Often times I have clients tell me they have a Will that was prepared years ago and it is no longer valid. My response to them is that a Will is generally valid unless it is revoked. The fact a Will was prepared years ago does not automatically make a Will invalid. A Will can be revoked by destroying the Will with the intent and purpose of revoking it or by signing a new Will. If the Will has not been torn up or cancelled by other means, it is likely still valid. It is important to know that Washington law requires that any person having custody or control of any Will, must deliver the Will to the personal representative or the court having jurisdiction upon being notified of the death of the testator, so that prior Will could very well end up being carried out. That said, it is very important to review your Will and update it if it no longer reflects your wishes.
A good rule of thumb is that you should review your estate plan every 3 – 5 years or when there is a significant change in your life. You should consider whether you have had any changes in your family, such as births, deaths, marriages, or divorces. You should also consider whether your financial situation has significantly changed. Bottom line, you need to decide whether your estate plan, which includes your Will, still accurately sets forth your wishes as to who will receive your property at your death and who will carry out your wishes.

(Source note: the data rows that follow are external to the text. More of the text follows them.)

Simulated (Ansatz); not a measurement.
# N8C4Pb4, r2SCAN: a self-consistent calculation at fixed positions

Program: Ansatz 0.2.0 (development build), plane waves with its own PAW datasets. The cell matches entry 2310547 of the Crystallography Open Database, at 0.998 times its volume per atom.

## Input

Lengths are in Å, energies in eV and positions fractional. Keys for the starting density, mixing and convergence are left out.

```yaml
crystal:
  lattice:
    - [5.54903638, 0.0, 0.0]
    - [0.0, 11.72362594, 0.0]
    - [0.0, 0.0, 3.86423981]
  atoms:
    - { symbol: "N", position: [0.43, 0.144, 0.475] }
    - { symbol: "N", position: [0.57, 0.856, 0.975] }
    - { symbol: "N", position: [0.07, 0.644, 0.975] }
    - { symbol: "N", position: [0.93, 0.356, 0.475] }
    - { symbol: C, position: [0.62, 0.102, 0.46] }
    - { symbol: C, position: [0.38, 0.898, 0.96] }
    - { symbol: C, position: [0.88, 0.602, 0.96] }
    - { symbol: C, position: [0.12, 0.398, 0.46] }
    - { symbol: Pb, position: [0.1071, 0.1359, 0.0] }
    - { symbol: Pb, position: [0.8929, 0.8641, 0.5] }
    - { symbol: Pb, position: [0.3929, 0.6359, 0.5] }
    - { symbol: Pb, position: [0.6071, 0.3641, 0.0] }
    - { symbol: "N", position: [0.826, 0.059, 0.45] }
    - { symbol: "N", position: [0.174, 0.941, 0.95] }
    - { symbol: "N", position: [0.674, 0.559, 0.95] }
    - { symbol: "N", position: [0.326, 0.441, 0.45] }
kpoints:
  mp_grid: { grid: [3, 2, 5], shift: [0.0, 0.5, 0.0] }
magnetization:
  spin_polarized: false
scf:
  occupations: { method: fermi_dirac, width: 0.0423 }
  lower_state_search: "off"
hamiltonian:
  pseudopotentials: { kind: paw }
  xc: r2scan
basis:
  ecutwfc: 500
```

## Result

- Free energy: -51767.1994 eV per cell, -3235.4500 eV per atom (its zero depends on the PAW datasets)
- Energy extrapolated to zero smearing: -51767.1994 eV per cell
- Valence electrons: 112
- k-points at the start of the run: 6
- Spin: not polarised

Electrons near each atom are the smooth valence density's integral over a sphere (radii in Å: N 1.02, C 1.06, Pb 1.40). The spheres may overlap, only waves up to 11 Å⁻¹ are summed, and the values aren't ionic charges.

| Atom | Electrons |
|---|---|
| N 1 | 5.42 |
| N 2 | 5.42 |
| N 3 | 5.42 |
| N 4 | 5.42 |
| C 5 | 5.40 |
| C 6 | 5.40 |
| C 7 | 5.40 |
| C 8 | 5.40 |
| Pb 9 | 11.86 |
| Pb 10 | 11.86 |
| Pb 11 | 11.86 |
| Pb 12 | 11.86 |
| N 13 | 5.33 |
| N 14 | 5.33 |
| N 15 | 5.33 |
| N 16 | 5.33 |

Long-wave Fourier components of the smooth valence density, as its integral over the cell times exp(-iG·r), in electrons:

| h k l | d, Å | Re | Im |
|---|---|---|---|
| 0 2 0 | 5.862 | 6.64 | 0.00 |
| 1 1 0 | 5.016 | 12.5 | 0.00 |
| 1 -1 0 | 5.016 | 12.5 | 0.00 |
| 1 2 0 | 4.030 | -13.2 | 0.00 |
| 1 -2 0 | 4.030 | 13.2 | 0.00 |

If you find you have had changes since your Will was prepared or since the last update, you may benefit by sitting down and with an experienced estate planning attorney to determine if it needs adjusting.
Your Will can be adjusted in two ways, by signing a Codicil to your Will or by signing a new Will. A Codicil is a supplement to your Will that explains, modifies or revokes a Will or part of one. Once you and your attorney decide what updates are necessary, your attorney will advise you whether a Codicil or a new Will is the best method for your updates.